Auxin Solar Inc. is asking the U.S. Commerce Department to investigate possible efforts to circumvent tariffs with the imports of equipment from Malaysia, Thailand, Vietnam and Cambodia.
The company alleges the solar imports use parts or components from China and that producers are assembling equipment in the Southeast Asian nations as a way of skirting duties, according to a filing made to the department in Washington.
The move essentially revives a failed effort by a group of anonymous solar manufacturers to spur a separate probe that was ultimately rejected by the Commerce Department in November. However, the companies behind that push kept their identity under wraps despite pressure from the Commerce Department to unmask themselves. By contrast, with its filing Tuesday, California-based Auxin is making a public push to effectively expand the reach of roughly decade-old tariffs against Chinese solar imports.
The petition heightens trade concerns for solar importers and manufacturers. President Joe Biden’s administration last year banned solar equipment using raw materials originally from China-based Hoshine Silicon Industry Co. in an effort to confront alleged human-rights abuses in the Xinjiang region. The restrictions have led to blocks on imports of solar modules from key global producers including Longi Green Energy Technology Co.
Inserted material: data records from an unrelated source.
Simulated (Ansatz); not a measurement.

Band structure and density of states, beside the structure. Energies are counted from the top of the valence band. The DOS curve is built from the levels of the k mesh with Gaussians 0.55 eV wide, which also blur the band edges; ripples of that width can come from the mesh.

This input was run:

Last week, Biden opted to extend separate tariffs on some imported solar equipment along with an exemption for two-sided panels widely used in utility-scale solar projects.
Renewable power advocates took a dim view of the petition, with Heather Zichal, the chief executive of the American Clean Power Association, calling it a “meritless” bid “for a competitive advantage that hurts American jobs and endangers solar projects” in the U.S.
“These filings are a costly distraction from the need to quickly deploy renewable energy at scale,” Zichal said in a statement.
U.S. renewable power advocates have warned that expanded trade barriers threaten to slow the energy transition and solar installations inside the country, particularly new curbs on equipment produced in Malaysia, Thailand and Vietnam. Those countries account for most solar imports by the U.S.
“This is yet a new risk for the U.S. solar industry,” analysts at Roth Capital Partners said in a note Tuesday.
The Biden administration has less latitude on the matter in comparison with other trade disputes involving solar equipment, and the Auxin petition appears to address deficiencies in the failed anti-circumvention claim manufacturers pursued last year, Roth said in its note to clients.
Chinese firms dominate the manufacture of photovoltaic panels, a multi-step process often occurring in separate factories that can be located in different provinces or even countries. Several suppliers have opened plants in other nations in recent years for the last stage, assembling the solar modules.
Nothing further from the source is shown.